The most essential advantage of the present invention is that liquid and gas is given increased pressure in one and the same unit. Thus, there is no need of conventional gas/liquid separation and the liquid pump may be omitted. A compression system may hence be made substantially simpler and may be produced at a substantially lower cost.

SHORT DESCRIPTION OF THE DRAWINGS

A preferred embodiment of the invention shall in the following be described in further detail referring to the drawings, where:

FIG. 1 shows schematically a diagram of a sub sea system according to the prior art;

FIG. 2 shows schematically a diagram of a sub sea system including a flow conditioner according to the present invention, based on the venturi principle;

FIG. 3a shows schematically in further detail a unit according to the invention;

FIG. 3b shows in enlarged scale the featured indicated within the ring A in FIG. 3a;

FIG. 4 shows schematically a detail of an alternative embodiment of a wet gas compressor according to the present invention;

FIG. 5 shows a generic sub sea system according to the present invention, where a multiphase meter is used for measuring the volume of gas and liquids at the inlet of the wet gas compressor, thus providing data used in a conventional anti-surge control system, and a recirculation loop (anti-surge line) and where the flow conditioner is based on separation the gas and liquid and providing a controlled re-entrainment of the liquid into the gas within the tank;

FIG. 6 shows a detailed sub sea system according to the present invention where the wet gas compressor is powered by an electromotor and where the process gas is used for preventing formation of hydrate and ice downstream of the anti-surge valve; and

FIG. 7 shows in a more detail a schematic disclosure of the flow conditioner used in the system shown in FIGS. 5 and 6.

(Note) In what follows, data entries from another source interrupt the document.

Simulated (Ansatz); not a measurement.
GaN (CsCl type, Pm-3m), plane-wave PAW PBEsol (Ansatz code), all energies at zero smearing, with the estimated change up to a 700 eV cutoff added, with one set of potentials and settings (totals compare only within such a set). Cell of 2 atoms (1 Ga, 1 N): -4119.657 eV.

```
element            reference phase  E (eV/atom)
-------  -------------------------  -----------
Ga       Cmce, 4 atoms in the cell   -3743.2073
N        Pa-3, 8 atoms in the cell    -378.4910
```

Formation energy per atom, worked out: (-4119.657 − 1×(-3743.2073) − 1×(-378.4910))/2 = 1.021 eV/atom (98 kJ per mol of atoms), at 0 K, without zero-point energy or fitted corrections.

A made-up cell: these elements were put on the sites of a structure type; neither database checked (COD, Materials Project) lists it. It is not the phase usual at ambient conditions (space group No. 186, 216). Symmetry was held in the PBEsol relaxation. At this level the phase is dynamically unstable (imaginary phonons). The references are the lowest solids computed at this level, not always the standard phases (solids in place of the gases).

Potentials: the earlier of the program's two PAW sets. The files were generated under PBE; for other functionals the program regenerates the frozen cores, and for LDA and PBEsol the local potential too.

DETAILED DESCRIPTION OF THE INVENTION

FIG. 1 shows schematically a system diagram of sub sea compressor system 10 according to a prior art solution. According to the prior art solution the system comprises a supply line 11 where the well flow either may flow naturally due to an excess pressure in the well through the ordinary pipe line 41, when the valves 49 and 51 are closed, while the valves 52 and 54 are open, or through the compressor system when the valves 49 and 51 are open and the valves 52 and 54 are closed.

When the well flow is fed into the compressor system 10, the well flow is fed to a liquid scrubber or separator 12, where gas and liquid/particles are separated. Up front of the inlet to the liquid separator 12, a cooler 13 is arranged, cooling the well flow down from typically 70° C. to typically 20° C. before the well flow enters the liquid separator 12. The cooler 13 reduces the temperature of the well flow so that liquid is separated out and the portion of liquid is increased. This reduction of mass flow of gas which is fed into the compressor 17 reduces the power requirement in the compressor 17. The cooler 13 may in principle be placed upstream of the compressor 17, as shown in FIG. 1. A corresponding cooler may possibly also in principle be placed downstream of the compressor 17, thereby securing a temperature lower than the limiting temperature in the pipe line.

The liquid separated out in the separator 12 is then fed through a liquid volume metering device 54 and into the pump 15. The metering device 54 may alternatively be arranged upstream of the pump 15. Further, the liquid from the pump 15 is returned back to the separator 12 in desired volume by regulating a valve 50. Said circulation of liquid secures a larger operational range (larger liquid volumes) through the pump 15.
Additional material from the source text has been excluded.